The largest challenge of the traditional security assessment exercise is effectively remediating all of its findings. Poorly communicated recommendations or remediation fatigue can prevent the addressing of all findings, making the task seem daunting. A cyber security ratings platforms offer a new and advanced way to manage an organization’s cybersecurity risk profile. Cyber security ratings terribly new or revolutionary. However, myCYPR takes it a step further with its interactive web-based dashboard for managing findings and remediation. This evolves the concept of a cyber security rating into a risk management solution allowing for a more advanced way to address risk and remediate all findings.
Today, hackers often exploit vulnerabilities that were previously identified in security assessments. The Home Depot and City of Baltimore breaches are well-known examples of this, as evidence showed that prior assessments had identified the weaknesses that were exploited.
myCYPR provides multiple levels of perspective into risk data through its easy to consume web-based dashboard. This platform solves five significant issues with current market rating and assessment solutions, improving remediation efforts.

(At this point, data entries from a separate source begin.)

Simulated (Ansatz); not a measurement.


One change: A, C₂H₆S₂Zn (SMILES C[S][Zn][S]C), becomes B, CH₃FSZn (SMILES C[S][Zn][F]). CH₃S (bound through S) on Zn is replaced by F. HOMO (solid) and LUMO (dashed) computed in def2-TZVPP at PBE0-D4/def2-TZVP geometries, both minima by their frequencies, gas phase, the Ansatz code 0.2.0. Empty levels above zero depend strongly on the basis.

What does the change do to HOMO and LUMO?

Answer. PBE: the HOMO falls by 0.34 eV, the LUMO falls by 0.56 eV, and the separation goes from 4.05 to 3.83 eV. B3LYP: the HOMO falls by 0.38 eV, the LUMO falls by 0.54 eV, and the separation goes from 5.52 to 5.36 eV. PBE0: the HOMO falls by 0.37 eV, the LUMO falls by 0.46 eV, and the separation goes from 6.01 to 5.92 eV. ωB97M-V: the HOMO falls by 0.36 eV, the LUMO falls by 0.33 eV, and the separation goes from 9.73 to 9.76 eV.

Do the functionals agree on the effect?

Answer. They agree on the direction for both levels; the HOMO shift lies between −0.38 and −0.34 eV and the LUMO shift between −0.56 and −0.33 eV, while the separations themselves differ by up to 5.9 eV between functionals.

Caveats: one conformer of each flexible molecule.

Problem 1: Risk data is difficult to consume and remediate.
The web-based dashboard provides a high-level overview of an organization’s risk data through an overall score ranging from 250 to 900, similar to a credit score. It also breaks down risk into categories like technical vulnerabilities, operational maturity, and application risk. Users can drill down into specific findings and remediation data as needed and track progress, which dynamically updates the score. A downloadable report of findings is available at various points.
Problem 2: Risk data used in legacy ratings solutions is unreliable.
Many risk rating vendors use free public data, or open-source intelligence (OSINT), to score an organization’s risk posture. Others separately include self-assessment to improve reliability. However, both methods should be used within a program that considers risk data accuracy and reliability. Relying solely on historical and uncontrollable public data may not reflect the actual risk posture. A reliable solution, like myCYPR, includes risk data from multiple sources, including internal audited operational security (OPSEC) data and OSINT.
Problem 3: Risk planning, prioritization and budgeting is difficult and time-consuming.
Organizations have a cybersecurity risk remediation budget, but successful breaches are still prevalent due to misaligned spending. The issue is prioritizing some areas of the risk landscape over others, resulting in ineffective implementations. The platform can better align priorities by visualizing the highest risk findings and estimated remediation costs for effective budget management.
Problem 4: Defining risk posture between audits is unreliable.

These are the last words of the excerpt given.